In Prerequisites for Continuous Deployment Dan Ackerson asked “What are your major obstacles to deploying continuously to your live servers”?
This must have been a rhetorical question, since my response is “awaiting moderation”. Why ask a question if you don’t want answers?
There are a number of obstacles to deploying meaningful changes continuously to live production servers, besides having a working Continuous Integration environment and following disciplined development practices.
Making interface changes and certifying them with partners. Making database schema and data changes. Security checks. Destructive testing and stress testing for performance-sensitive online transactional systems. And so on. Most of the changes that people talk about releasing continuously are trivial: minor tweaks, cosmetic fiddling or small bug fixes. Anything bigger has to be done more carefully.

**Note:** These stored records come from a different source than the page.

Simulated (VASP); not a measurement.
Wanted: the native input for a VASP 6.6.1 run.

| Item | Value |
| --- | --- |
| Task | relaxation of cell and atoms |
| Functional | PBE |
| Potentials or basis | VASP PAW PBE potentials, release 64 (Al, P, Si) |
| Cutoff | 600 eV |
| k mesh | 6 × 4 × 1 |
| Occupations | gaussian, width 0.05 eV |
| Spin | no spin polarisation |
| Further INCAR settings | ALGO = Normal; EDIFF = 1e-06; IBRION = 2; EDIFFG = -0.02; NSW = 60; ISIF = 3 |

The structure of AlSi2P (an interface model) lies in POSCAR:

Schema changes can’t be made continuously. Bigger functional changes can’t and shouldn’t be made continuously, even with dark launching. Etsy for example (one of the companies used as a poster child for Continuous Deployment), doesn’t continuously deploy bigger public-facing features. They take their time and design them and prototype them and test them and review them and plan them out with operations and customer support and product management like any sane organization. See John Allspaw’s keynote at Surge last year.
Ackerson talks about “sufficient” automated test coverage. Automated testing isn’t enough for every (any?) system or every (any?) company, certainly not automated testing at 35% coverage which is much much lower than say Jez Humble recommends in Continuous Delivery.
You also have to account for code reviews and security checks, which could be done before check-in. This is how some companies are able to achieve Continuous Deployment – they move some of the necessary and responsible steps like code reviews up before check-in, so you know the code is already pretty good.
Too many descriptions of Continuous Deployment make it sound too simple and too easy. It’s not, and even organizations that have a lot of experience with it continue to have security and reliability problems: Facebook, Wordpress, …
Yes there’s a lot to learn from Continuous Deployment, about streamlining and simplifying release and deployment, and reducing risk by breaking work down into smaller and smaller pieces and tying all of this together with ops monitoring and metrics. But it’s not the “Holy Grail of Devops”, or at least it shouldn’t be. There's a lot more to DevOps than Continuous Deployment, which is a good thing.